Imperial Portraiture in Troubled Times.
With the reign of Marcus Aurelius (161–180 c.e.) the long period of peace that the empire had enjoyed came abruptly to an end. There were grim times ahead, and imperial portraiture conveyed a new message of suffering and sadness. A relief sculpture of Marcus Aureliusthat once adorned a lost imperial arch shows him bearded after the style of the emperor Hadrian (r. 117–138 c.e.) who had worn a beard to hide scars on his face. Marcus' face is that of a care-worn man. His eyes are incised rather than merely painted, creating a melancholy effect that no doubt was a window to his soul. The sense of sadness is even greater in the portrait of a short-lived emperor, Decius (r. 249–251 c.e.), in the Capitoline Museum in Rome. He is balding and what is left of his hair is clipped short. The sculptor made no effort to flatter. His gaze is fixed upwards, as if he hoped for help from above. If so, the help failed to arrive, for Decius died in a disastrous defeat at the hands of the Goths. After 268 c.e., when the empire began to revive under a succession of emperors from Illyria (modern Croatia and Serbia), first Claudius Gothicus (r. 268–270 c.e.) and then Aurelian (r. 270–275 c.e.), the emperors are shown as men of action with several days' growth of beard. Realism increased to the point of brutalism. The emperors are shown as tough and effective rather than handsome.

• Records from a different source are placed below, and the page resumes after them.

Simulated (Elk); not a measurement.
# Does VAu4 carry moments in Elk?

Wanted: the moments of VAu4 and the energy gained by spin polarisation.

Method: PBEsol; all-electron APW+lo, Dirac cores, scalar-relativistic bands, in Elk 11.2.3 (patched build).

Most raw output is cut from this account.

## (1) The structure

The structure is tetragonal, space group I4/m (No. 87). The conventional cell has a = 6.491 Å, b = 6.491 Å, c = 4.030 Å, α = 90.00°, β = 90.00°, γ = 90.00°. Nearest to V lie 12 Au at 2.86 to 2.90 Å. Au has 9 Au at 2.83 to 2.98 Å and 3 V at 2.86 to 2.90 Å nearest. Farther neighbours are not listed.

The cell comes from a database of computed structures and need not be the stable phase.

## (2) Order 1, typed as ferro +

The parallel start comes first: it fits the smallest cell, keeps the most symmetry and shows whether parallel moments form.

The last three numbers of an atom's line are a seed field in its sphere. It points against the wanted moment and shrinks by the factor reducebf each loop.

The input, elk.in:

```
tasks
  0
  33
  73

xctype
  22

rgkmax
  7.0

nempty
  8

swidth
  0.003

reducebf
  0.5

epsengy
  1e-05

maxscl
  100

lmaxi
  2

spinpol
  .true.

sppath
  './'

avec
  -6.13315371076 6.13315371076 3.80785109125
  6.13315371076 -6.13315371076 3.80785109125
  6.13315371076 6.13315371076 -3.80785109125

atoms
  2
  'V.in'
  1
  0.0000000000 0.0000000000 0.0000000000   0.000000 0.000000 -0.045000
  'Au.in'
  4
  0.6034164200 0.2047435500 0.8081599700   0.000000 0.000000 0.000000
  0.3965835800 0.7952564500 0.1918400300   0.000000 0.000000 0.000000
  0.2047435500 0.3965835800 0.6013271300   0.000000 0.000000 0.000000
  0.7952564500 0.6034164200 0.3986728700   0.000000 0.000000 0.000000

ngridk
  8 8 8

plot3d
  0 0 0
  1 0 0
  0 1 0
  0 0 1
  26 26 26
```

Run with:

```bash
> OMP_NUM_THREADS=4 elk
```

The Loss of Individuality.
A great political change occurred at the end of the third century c.e. In 284 c.e. a soldier from Illyria named Diocles was elected emperor by the Roman army. He immediately changed his name to Diocletian and chose a colleague, a fellow soldier named Maximian, to share the imperial office. A few years later, he chose two more junior colleagues, naming them "Caesars." So the empire was ruled by a committee of emperors, two bearing the title "Augustus" with one of them, Diocletian, senior to the other, and two with the title of "Caesar." This tetrarchy (the rule of four men) lasted until 305 c.e., when Diocletian retired and persuaded his colleague, Maximian, to retire as well. At San Marco Cathedral in Venice there is a remarkable group portrait of the tetrarchs that captures the spirit of the new age. It is made of porphyry, a hard reddish granite from Egypt which, because of its dark crimson color, was considered particularly fitting for representing emperors. The tetrarchs are each shown embracing another with one arm; with the other arm each grasps his sword. They have larger, cubical heads on squat, shapeless bodies. This sculpture group represents the tetrarchy as an office rather than a group of individuals. The sculptural form is less important than the message it conveys. The same spirit, too, informs a colossal portrait of the first Christian emperor, Constantine, who united the Roman Empire under his rule in 323 c.e. and founded a new capital, Constantinople, the next year. The portrait, which is in Rome in the Palazzo dei Conservatori, is over two and a half meters (8.2 feet) tall, and it is what remains of a seated statue, over nine meters (30 feet) in height, that has a core of brick, a wooden torso covered with bronze, and head and limbs of marble. The face is a mask. Enormous eyes are set into the broad planes of the face. The eyes stare beyond the onlooker as if their gaze is fixed on Heaven where resides the ultimate authority. This is an image of power and Christian faith, and the message that it conveys almost overwhelms the human individualism of the portrait.
Painted Portraits.
Few of the imperial portraits survived to modern times, except for marble sculptures. While portraits were also painted on wood in hot, colored wax, only one such rendering exists today: a portrait of the family of the emperor Septimius Severus (193–211 c.e.). These wooden portraits were sent to the far corners of the empire and set up in public places when a new emperor ascended the throne. The best examples of portraits come from Roman Egypt. They are mummy portraits painted on wooden panels and placed over the face of the corpse that is then wrapped in long bands of white linen. The portrait painters used the encaustic technique, mixing their pigments with hot wax and then applying them to the smooth surface of the wooden panel. The dry climate of Egypt has preserved the wood and the colors have not faded. The faces show the man or woman in the prime of life. They were probably painted some years before the time of death. There are no side-views or three-quarters views; the pose is always frontal, and the eyes transfix the viewer with a sober, almost melancholy gaze, conveying a sense of spirituality. Their eyes are windows to their souls. Hundreds of these portraits have been found in the Fayum province of Egypt west of the Nile River, and they date mostly from the second and third centuries c.e. They show how portrait painting developed in the Roman Empire in the years following the eruption of Mt. Vesuvius in 79 c.e. It is interesting to compare them with imperial portraits of the same period. The medium is different and these portraits from the Fayum portray ordinary people, not emperors. Yet one can detect a similarity in spirit. Both suggest that the everyday life with its troubles and turmoil is not all there is to life.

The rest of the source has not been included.